Alert Rules and Fault Signatures

Zebrium's unique strength is its ability to autonomously detect incidents by creating virtual traces across anomalies in logs and metrics. But it is by no means limited to auto-detection only - any existing knowledge about critical problems can also be captured as user defined alert rules or fault signatures. 

To create a query based alert rule, simply set the filters and search terms that define the results of interest. Then you can save it as an alert rule, with a user defined threshold and alert destination (e.g. a webhook or email).

create_alert_rule

The resulting alerts give you a count of unique event types, and a clickable link to view the events matching that notification.

alert_rule_example

Zebrium also offers a powerful alternative to query based alert rules. If you want to build a rule based on a sequence of very specific event types, the Signature capability allows you to do that. You can also specify predicates or conditions on fields within those event types, a time window within which they must occur, and suppress repeated alerts if there are multiple occurrences in an hour or day for example.

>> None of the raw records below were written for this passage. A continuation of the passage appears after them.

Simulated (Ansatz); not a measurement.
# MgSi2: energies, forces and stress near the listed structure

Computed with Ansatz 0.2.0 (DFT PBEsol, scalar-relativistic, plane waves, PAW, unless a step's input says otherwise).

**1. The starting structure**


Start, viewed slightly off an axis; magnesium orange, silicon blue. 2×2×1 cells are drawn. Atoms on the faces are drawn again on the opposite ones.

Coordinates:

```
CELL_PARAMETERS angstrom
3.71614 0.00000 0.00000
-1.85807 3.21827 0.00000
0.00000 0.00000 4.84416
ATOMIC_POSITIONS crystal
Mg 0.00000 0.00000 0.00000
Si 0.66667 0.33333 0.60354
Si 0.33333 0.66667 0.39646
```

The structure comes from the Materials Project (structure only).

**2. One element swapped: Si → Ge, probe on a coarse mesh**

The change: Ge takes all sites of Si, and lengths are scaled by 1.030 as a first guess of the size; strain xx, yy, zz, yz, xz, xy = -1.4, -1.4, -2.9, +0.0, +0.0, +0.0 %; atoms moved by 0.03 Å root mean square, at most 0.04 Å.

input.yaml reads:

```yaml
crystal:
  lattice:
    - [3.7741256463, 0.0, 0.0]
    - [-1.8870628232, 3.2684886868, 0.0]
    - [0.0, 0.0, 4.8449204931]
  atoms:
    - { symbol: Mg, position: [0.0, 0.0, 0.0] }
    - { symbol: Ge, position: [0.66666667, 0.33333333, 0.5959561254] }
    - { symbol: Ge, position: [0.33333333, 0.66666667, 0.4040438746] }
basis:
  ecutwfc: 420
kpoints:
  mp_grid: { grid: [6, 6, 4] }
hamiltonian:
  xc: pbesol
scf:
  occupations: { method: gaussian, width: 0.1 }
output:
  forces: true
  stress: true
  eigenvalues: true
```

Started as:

To take advantage of this, simply tag the events of interest as "favorites" (click the star button to the left of an event in the log tab), and go to signatures tab. Here you can label the event types, pick the fields you want to set conditions on, and specify things like time range and suppression of repeated alerts.

signature_creation

Finally, you can name the rule, assign it a priority and categorize it. High priority alerts are automatically sent to the default slack channel as well as any custom webhooks specified by the user.

signature_definition

High priority signatures can also be viewed as a heatmap in the logs tab - allowing filtering or navigation of events matching the signature hits.

signature_heatmap